I feel the title of Mr. Liddick’s column is right but the wrong parties are blamed for today’s loan mess. While Mr. Liddick did manage to pen another very well-written column and one that appeared to be well documented, one has to question his sources for such information as to why we had banking regulations in the first place. Asking a banker why people cannot get loans today is a little bit like asking an arsonist why he set a fire.
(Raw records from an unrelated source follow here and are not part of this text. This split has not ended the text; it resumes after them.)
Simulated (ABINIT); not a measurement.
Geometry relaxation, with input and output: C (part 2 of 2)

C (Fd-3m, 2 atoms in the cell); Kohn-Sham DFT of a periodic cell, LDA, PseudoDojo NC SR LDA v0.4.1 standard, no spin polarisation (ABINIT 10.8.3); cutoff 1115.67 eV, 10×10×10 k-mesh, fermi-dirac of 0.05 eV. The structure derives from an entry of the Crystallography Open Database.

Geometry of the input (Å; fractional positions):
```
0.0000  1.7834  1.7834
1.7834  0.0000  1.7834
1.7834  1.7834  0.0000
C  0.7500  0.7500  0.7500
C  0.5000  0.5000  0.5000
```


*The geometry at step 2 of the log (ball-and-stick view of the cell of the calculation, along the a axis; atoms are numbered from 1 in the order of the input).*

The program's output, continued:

Back in the days when banks, savings and loans, insurance companies, and investment houses (i.e. Wall Street firms) were fully separate entities, people went to the appropriate source for a loan. Someone who wanted a house went to their local savings and loan. A business owner went to a big bank and worked with someone who specialized in these things. Before the late 1990s, these firms actually made a loan decision based on the customer’s willingness to pay and then held onto the loans until they were paid off. I clearly remember having to dig up the 10 percent downpayment necessary on our first house. While government programs aimed at increasing minority home ownership were an early part of the free money flow, the 2000s saw loans literally handed to people in the streets. The big banks and Wall Street were certainly acting extremely irresponsible. Many of the recent books like “Too Big to Fail” by Andrew Ross Sorkin or “A Colossal Failure of Common Sense: The Inside story of the Collapse of Lehman Brothers” by Lawrence McDonald explain this very well.

In recent years, and particularly in the eight year ramp-up to the housing and financial crash, most firms who issued loans simply sold the loan to another outfit that bundled it up and sold it to firms that securitized the loans. This happened with every kind of loan imaginable. The source firm was completely off the hook. What happened to these financial products after they were sold is far too complicated for a letter, but the whole process led to the money guys to getting rich while a good chunk of the country used their houses as an income source.

No, Mr. Liddick, it was not Sen. Dodd and Rep Frank’s 1977 programs or even the Clinton era enhancements that tanked the ship and led to today’s partial return to banking sanity. It was the eradication of regulations started in the 1930s that took us down this path. It is unfortunate that today’s poor banks have to set aside 3 percent of their loans for reserves instead of selling everything off to a CDO swindler. Maybe when they treat the loan business for what it is, their owners can make a living without having to shore up their stockholders.

To be fair, some of the rules that were introduced in the Dodd-Frank bill may be a bit too rigid. People like retirees with money in the bank and no outside income should be able to use their funds to buy a house and still get a loan. That’s tough these days. Some business owners are in the same boat. However, if the GOP is successful in killing Wall Street reform, we are back to the days of rampant gambling with our houses.